The third spread, however, introduces Dismas as an adult, after a few pages of his boyhood, where he was being trained up in his evil ways as a street urchin under the sway of a criminal named Gestas. This spread’s words were few, and it gave me a potential for a more simple portrait-type scene, and was our best bet. We were under another very tight deadline, and though I would have preferred to recommend a standalone illustration that would only be used on the cover, to free us from needing to re-use an interior, there was no time in this marathon, and this was a decent option.
We all learned some lessons in our second foray together, so with return book designer Carolyn McKinney, who I can’t say enough nice things about, we had some advantages. She joined us from the start this time, and I asked her to provide me with a rough blocking of the text per spread before I even started. This allowed me to gauge the room I’d have to compose things; last time since she was brought aboard the project late, it meant otherwise unnecessary revisions to make room for the actual text.
With this blank text-only dummy, I was able to rough out the entire book. I was free to move the blocks around a little, as they were only her “sketch”, as it were, of the text placements. Roughing out the entire book allowed the author (who doubled as Art Director here, again) to see the flow of the visual narrative, and we could discuss the project as a whole. I did this last time as well, but with Carolyn helping from the start, things went much more smoothly on this front.
It was Carolyn actually who recommended flipping the illustration, which was a great idea, as it put Dismas’ first adult appearance right under the sad, terse sentence, “Time hardened Dismas.” I had other reasons to compose it as I did, but her instincts were correct, I think.
From here, I added the additional step of rendering out pencil studies of everything, then putting together another dummy for presentation. Interpreting the very rough sketches is sometimes a little tricky. Last time we didn’t have the time for the more detailed drawing step, and there were some surprises going straight to final from roughs that required revisions on my part. For most of my illustration over the past 20 years, I’ve use very tightly drawn sketches to avoid just those surprises. You see that constantly at Art of the Day here. Though I had a few more weeks total for this project, a lot of it was used to add in these more detailed drawings as an in-between step.

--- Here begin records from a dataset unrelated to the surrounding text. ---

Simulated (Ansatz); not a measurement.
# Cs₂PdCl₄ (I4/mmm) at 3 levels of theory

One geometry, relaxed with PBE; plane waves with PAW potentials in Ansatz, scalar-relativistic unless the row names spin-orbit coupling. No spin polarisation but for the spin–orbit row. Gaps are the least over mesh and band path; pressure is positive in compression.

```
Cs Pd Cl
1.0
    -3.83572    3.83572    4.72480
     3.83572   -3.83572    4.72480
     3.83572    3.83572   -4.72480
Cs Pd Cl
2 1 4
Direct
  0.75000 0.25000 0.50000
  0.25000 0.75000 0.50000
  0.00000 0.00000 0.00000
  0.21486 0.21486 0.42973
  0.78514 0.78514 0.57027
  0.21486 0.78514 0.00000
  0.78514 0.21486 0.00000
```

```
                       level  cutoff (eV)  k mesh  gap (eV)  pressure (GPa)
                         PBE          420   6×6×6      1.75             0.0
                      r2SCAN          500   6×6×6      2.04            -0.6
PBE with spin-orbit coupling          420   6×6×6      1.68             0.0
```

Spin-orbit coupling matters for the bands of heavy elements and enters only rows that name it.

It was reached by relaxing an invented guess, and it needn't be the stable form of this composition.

We used the earlier roughs to approve the overall value structure (light and dark patterns) and basic composition. We used the tight sketch stage to approve the characters themselves, only. Flipping the composition, and again not paying attention now to the dark/light patterns, we arrived here:
My notes indicated that this would be a last-light sunset scene. I had a visual narrative arc that began the story in late afternoon and proceeded to night in the following spread, mirroring Dismas’ descent as a criminal (the time-of-day arc continues throughout the book as a consistent thread). The author did not like the idea of the golden sunset cover I initially proposed this as, and asked me to move this to moonrise, already night. Simple enough, so I went to paint.
The painted art appears above, but knowing Raymond’s tastes, that desaturated sky was painted as I prefer. The spread in the book and the cover as I initially proposed it features some additional color, added digitally, as shown below.
This then was the cover as it was first submitted. It was among the first spreads finished so they could do their cover work, and I continued with other parts of the book. I then heard that the buyers were not very thrilled to have Dismas holding a knife on the cover, and thought the cover needed more color. To be honest, I kinda thought so too—that’s part of why I had recommended a sunset from the start. Shifting it to moonlight necessarily reduced the breadth of color.
I wasn’t much involved in some of the conversations that happened, but this is not a happy children’s story (spoiler alert: it ends with people hanging from crosses). Raymond did not like the idea of de-fanging Dismas, and though I agreed, it was agreed that we should probably try to make the buyers happy since they, you know, buy the books for the bigger chains.
There was the color issue still. I proposed that we revisit the sunset idea and did a digital mockup of what that might look like. A little clunky but gets the idea across. It would have been best to paint it rather than try to color grade it, but in a pinch it worked and I would have done more to unify things had we gone forward.
In this case, Raymond was able to see what he thought he would not like (sunset colors), and confirm that he did not like it.
We talked more about it and it was decided that I stick with night but deepen the coloration more and inject some purple into the night sky. These were things I didn’t love, but this was all outside my hands now. I worked on that, and reworked the hand and knife situation, delivering what I thought would be the final revision.

Interestingly, the slightly saturated coloration of how I sent in the original cover was the coloration that we used for the interior spread. It was fine for that purpose, but the intersection of the buyers’ tastes with the author’s vision meant the cover was going to be its own thing.
At this stage I started seeing the book designer begin to pass title text treatments back and forth and start putting all that together. I was by now in the home stretch on the rest of the book and it was all coming along nicely. Everyone was very excited to see the project taking shape, as Carolyn was inserting art into the book and finalizing her interior text and sending PDFs of the book in-progress around for review.
Once all the art was in and I was doing some last-minute tweaks on things, I received another request. On another spread, the Holy Family is tiny and visible in the silhouette of the moon as they come over a hill during their flight to Egypt (this story and Spider intersect). Raymond really liked the idea of bringing that piece into this one. But Dismas’ head is haloed by the moon here (intentional, and mirrors another illustration later in the book as another meta-narrative I had put into the visuals). So, I was asked to move the moon off to the side to swap in that little vignette, and to darken and deepen the sky even more. With that, the project was put to bed and Christmas was celebrated by all as the end of the year rapidly approached.
Again, it’s interesting to note how many of these changes were required just for the cover. The interior reads in the initial way.
Cover drama aside, I was happier overall with the art for our second book together. The bit of extra time I had and the established work partnership between the three of us allowed me a much smoother process overall and just that much more time to bring things more in line with my vision for an illustrated book.